Alumnus Honors His Band
The World War II vintage snare drum has such a long association with McMurry that it’s only fitting the prized instrument should be returned there. And that is exactly what happened Oct. 3 when 1952 graduate Odis Claxton donated that drum and two others to his alma mater.
The 1940s-era cream colored drum was fashioned almost entirely of wood because of the shortage of metal during the war.
“The only thing metal in it was the screws,” Claxton said during an interview at Coronado Nursing Home, where he now lives.
That drum and another one made by legendary drummer Billy Gladstone will be on display in the Bynum Band Hall at McMurry, while the third donation, a professional quality drum made by the Pearl Corporation, will be used by students.

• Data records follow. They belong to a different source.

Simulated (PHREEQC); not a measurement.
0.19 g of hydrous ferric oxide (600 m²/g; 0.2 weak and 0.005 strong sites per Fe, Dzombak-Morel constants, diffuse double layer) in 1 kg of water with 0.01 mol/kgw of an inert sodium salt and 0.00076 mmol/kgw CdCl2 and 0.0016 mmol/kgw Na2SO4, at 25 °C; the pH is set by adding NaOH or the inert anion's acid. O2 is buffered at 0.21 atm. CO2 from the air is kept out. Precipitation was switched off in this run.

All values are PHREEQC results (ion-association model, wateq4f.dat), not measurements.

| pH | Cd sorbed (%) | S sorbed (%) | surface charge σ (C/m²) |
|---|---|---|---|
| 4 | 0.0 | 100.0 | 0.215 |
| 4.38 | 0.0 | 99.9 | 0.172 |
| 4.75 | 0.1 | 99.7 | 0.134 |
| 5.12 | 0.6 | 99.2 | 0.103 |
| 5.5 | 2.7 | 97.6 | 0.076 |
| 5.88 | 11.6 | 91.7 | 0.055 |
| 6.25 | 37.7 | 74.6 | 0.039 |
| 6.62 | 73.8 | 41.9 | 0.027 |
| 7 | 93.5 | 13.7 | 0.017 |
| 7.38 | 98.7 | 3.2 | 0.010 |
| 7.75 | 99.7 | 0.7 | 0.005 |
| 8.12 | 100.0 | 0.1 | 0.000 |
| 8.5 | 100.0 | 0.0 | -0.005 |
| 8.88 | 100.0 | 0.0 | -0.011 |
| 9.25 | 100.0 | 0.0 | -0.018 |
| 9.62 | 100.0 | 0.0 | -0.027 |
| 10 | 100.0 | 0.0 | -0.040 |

“That’s a great addition” to the collection of percussion instruments McMurry owns, said L. Keith Lloyd, assistant director of bands.
Lloyd, who has been at McMurry eight years, developed a friendship with Claxton about seven years ago and it has been a good one. When he was able Claxton, 82, would join McMurry musicians for Sunday afternoon jam sessions.
McMurry faculty and students often would take an ensemble to play for Claxton when he was in assisted living.
Until recent years, Claxton could still play with the best of them. A 1948 graduate of Abilene High School (AHS), Claxton was a music education major at McMurry, earning his degree in 1952. He then returned to AHS as assistant band director under Bob Fielder. For one year while he was still in high school, Claxton learned under legendary “Prof” Raymond Bynum, who left AHS to lead the McMurry program.
Even in high school, Claxton was a professional, filling in with a dance band at Abilene Country Club on occasion. Usually, he played drums, but not always.
“A little bit of bass fiddle sometimes,” he said. “Not much.”
The summer after graduation from AHS, Claxton attended band camp at McMurry, as did another young man named Jack Rumbley. After the camp, Claxton enrolled at McMurry and Rumbley set out for what is now the University of North Texas.
Both men would go on to become band directors. Some years later, Claxton bought the World War II vintage drum from Rumbley, who has since died.
The drum, along with others, recently was removed from a storage room by McMurry band students and taken to the University for proper care and display. The donated drums were accepted during a dedication ceremony at the recent breakfast for music alumni.